Creative Nonfiction

Geoff Dyer

Geoff Dyer, Brixton, London, 1988

 

I find a great Paris Review interview in ‘The Art of Nonfiction’ series from  a couple of years ago with Geoff Dyer, who begins by disagreeing with the parameters of his own interview, interrupting the interviewer as follows:

INTERVIEWER

The first thing I’d like—

DYER

Excuse me for interrupting, but—at the risk of sounding like some war criminal in the Hague who refuses to acknowledge the legitimacy of the court in which he’s being tried—I have to object to the parameters of this interview.

INTERVIEWER

On what grounds?

DYER

It’s titled “The Art of Nonfiction.” Now I could whine, “What about the fiction?” but that would be to accept a distinction that’s not sustainable. Fiction, nonfiction—the two are bleeding into each other all the time.

INTERVIEWER

You don’t distinguish between them at all?

DYER

I don’t think a reasonable assessment of what I’ve been up to in the last however many years is possible if one accepts segregation. That refusal is part of what the books are about. I think of all of them as, um, what’s the word? Ah, yes, books. I haven’t subjected it to scientific analysis, but if you look at the proportion of made-up stuff in the so-called novels versus the proportion of made-up stuff in the others, I would expect they’re pretty much the same.

Later in the interview, Dyer makes mention of David Hare’s remark that the two most depressing words in the English language are ‘literary fiction’, and then goes on to add that ‘creative nonfiction’ might well have taken over as the most odious of collocations. Since I teach a module entitled precisely ‘creative nonfiction’ at the university where I work, I am going to have to think out a pretty clear disclaimer at the start of each semester. Well, the kind of disclaimer I make already, to be fair.

Essentially we are talking about a distinction with which readers of this blog will be familiar, if not, I hope, entirely bored. ‘Creative nonfiction’ is creative by virtue (I guess) of having been written, and ‘nonfiction’, I suppose, by virtue of it not being ’fiction’, or ‘made up’. (I note also that the term itself used to be hyphenated (non-fiction), making it a challenge to, or questioning of, the thing it was not, but now that the hyphen has gone, the beast has been assimilated as a single concept, wearing its non-ness with pride, as it were). So Nonfiction is defined by what it is not. It is not ‘made up stuff’, but stuff that really happened. However, following the criteria established by Borges, and discussed by Blanco here, that ‘everything is fiction’ then how can such a genre as ‘nonfiction’, let alone ‘creative nonfiction’ occur? Why do we need these ridiculous denominations? Why can we not, as Dyer suggests, just have ‘books’?

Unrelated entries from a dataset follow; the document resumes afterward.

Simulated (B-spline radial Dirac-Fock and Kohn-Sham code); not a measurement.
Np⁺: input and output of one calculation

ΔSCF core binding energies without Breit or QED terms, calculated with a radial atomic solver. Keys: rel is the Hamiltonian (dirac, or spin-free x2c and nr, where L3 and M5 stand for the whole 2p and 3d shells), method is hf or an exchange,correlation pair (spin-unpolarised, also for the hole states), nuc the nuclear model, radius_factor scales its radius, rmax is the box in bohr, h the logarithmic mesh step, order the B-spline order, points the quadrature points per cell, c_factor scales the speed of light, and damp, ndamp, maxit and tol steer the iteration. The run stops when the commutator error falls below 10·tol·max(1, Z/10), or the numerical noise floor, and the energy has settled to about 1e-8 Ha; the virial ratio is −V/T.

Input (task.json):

In his account of acting as W.G. Sebald’s publisher, Christopher MacLehose describes Sebald’s resistance to The Rings of Saturn as being categorised within any literary genre at all: memoir, history, fiction, holocaust studies, travel writing etc: he wanted ‘all of them’, claims MacLehose – and yet, one suspects, at the same time, he wanted none of them. MacLehose says that the craving for categorisation makes booksellers happy, so that they can put the shelving in order, tell staff what to put where: well that seems fair, you have to have some criteria, cookery books for example, gardening etc, but then again . . . are cookery and gardening books not also examples of ‘creative nonfiction’? And what about ‘Poetry’?

To be continued, ad infinitum . . .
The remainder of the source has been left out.